问题
How to use lexer rules having same starting?
I am trying to use two similar lexer rules (having the same starting):
TIMECONSTANT: ('0'..'9')+ ':' ('0'..'9')+;
INTEGER : ('0'..'9')+;
COLON : ':';
Here is my sample grammar:
grammar TestTime;
text : (timeexpr | caseblock)*;
timeexpr : TIME;
caseblock : INT COLON ID;
TIME : ('0'..'9')+ ':' ('0'..'9')+;
INT : ('0'..'9')+;
COLON : ':';
ID : ('a'..'z')+;
WS : (' ' | '\t' | '\r' | '\n') {$channel=HIDDEN;};
When i try to parse text:
12:44
123 : abc
123: abc
First two lines are parsed correctly, 3rd - generates error. For some reason, '123:' ANTLR parses as TIME (while it is not)...
So, is it possible to make grammar with such lexems?
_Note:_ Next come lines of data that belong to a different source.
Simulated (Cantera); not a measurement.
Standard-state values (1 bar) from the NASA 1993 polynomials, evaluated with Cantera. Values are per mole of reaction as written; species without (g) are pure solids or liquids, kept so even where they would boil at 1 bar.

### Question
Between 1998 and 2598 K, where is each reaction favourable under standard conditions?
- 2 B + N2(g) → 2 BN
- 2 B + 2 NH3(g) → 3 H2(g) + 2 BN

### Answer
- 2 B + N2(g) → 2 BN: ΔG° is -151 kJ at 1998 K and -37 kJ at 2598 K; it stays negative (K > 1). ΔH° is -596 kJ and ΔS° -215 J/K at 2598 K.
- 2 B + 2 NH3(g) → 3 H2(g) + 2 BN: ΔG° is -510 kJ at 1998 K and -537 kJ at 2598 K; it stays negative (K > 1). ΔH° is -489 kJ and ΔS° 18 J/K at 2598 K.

Having such rules is necessary in my language for using both case-blocks and datetime constants. For example in my language it is possible to write:
case MyInt of
1: a := 01.01.2012;
2: b := 12:44;
3: ....
end;
回答1:
As soon DIGIT+ ':'
is matched, the lexer expects this to be followed by another DIGIT
to match a TIMECONSTANT
. If this does not happen, it cannot fall back on another lexer rule that matches DIGIT+ ':'
and the lexer will not give up on the already matched ':'
to match an INTEGER
.
A possible solution would be to optionally match ':' DIGIT+
at the end of the INTEGER
rule and change the type of the token if this gets matched:
grammar T;
parse
: (t=. {System.out.printf("\%-15s '\%s'\n", tokenNames[$t.type], $t.text);})* EOF
;
INTEGER : DIGIT+ ((':' DIGIT)=> ':' DIGIT+ {$type=TIMECONSTANT;})?;
COLON : ':';
SPACE : ' ' {skip();};
fragment DIGIT : '0'..'9';
fragment TIMECONSTANT : ;
When parsing the input:
11: 12:13 : 14
the following will be printed:
INTEGER '11'
COLON ':'
TIMECONSTANT '12:13'
COLON ':'
INTEGER '14'
EDIT
Not too nice, but works...
True. However, this is not an ANTLR short coming: most lexer generators I know will have a problem properly tokenizing such a TIMECONSTANT
(when INTEGER
and COLON
are also present). ANTLR at least facilitates a way to handle it in the lexer :)
You could also let this be handled by the parser instead of the lexer:
time_const : INTEGER COLON INTEGER;
INTEGER : '0'..'9'+;
COLON : ':';
SPACE : ' ' {skip();};
However, if your language's lexer ignores white spaces, then input like:
12 : 34
would also be match by the time_const
rule, of course.
回答2:
ANTLR lexers can't backtrack, which means once it reaches the ':' in the TIMECONSTANT rule it must complete the rule or an exception will be thrown. You can get your grammar working by using a predicate to test for the presence of a number following the colon.
TIMECONSTANT: ('0'..'9')+ (':' '0'..'9')=> ':' ('0'..'9')+;
INTEGER : ('0'..'9')+;
COLON : ':';
This will force ANTLR to look beyond the colon before it decides that it is in a TIMECONSTANT rule.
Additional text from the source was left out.